Connected Planning for Better Business With Anaplan
The ability to make fast decisions and implement them across each pillar of operations is becoming increasingly challenging for companies. The manager needs access not just to timely data, but also to tools that will help him understand the data and the potential impact of his decisions across the business, from sales and marketing through finance, supply chain, human resources, and operations. Anaplan Connected Planning allows planners and managers to integrate data from disparate facets of their business and to analyze it in real time, enabling them to break down disconnected budgeting and planning processes and take advantage of data-driven decisions. In Anaplan’s experience, customers adopting a connected planning strategy had faster decision making, increased productivity, accelerated planning and reporting, reduced costs, and increased flexibility through faster decision making.
PRESENT SITUATION
Planning today no longer occurs on an annual or quarterly basis, but rather on an ongoing basis in an effort by managers to optimize their businesses. Marketers, salespeople, operations managers, HR departments, IT departments, and supply chain managers need immediate access to actual data so they can plan and pivot faster and more often; finance need to understand the impact of those pivots right away on the bottom line.

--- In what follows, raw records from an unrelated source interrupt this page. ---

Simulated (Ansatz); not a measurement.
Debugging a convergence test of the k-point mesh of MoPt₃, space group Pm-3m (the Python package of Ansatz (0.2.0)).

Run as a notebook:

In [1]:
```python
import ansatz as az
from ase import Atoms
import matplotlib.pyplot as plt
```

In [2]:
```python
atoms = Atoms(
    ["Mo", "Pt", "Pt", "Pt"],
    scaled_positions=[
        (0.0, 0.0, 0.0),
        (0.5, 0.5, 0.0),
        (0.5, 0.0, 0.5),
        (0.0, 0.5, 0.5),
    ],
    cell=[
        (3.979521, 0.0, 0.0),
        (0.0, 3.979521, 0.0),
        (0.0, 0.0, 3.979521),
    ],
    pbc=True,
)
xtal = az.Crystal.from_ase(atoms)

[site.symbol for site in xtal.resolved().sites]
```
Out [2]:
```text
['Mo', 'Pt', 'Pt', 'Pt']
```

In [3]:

As a result, technology has become necessary to support planning. A few finance and planning professionals are now using planning apps, while line-of-business managers are utilizing spreadsheets to review and provide input to budgets. As a result, this created a planning process that was inherently flawed.
- Effortless: The influx of revised plans and slow planning cycles affected the productivity of managers and drove up the headcount in finance and planning departments.
- Time-consuming: Businesses had to spend significant time gathering, assimilation, and analysis of data from more than one operating system, which slowed decision-making and forced businesses to rely on old or imperfect data when making decisions.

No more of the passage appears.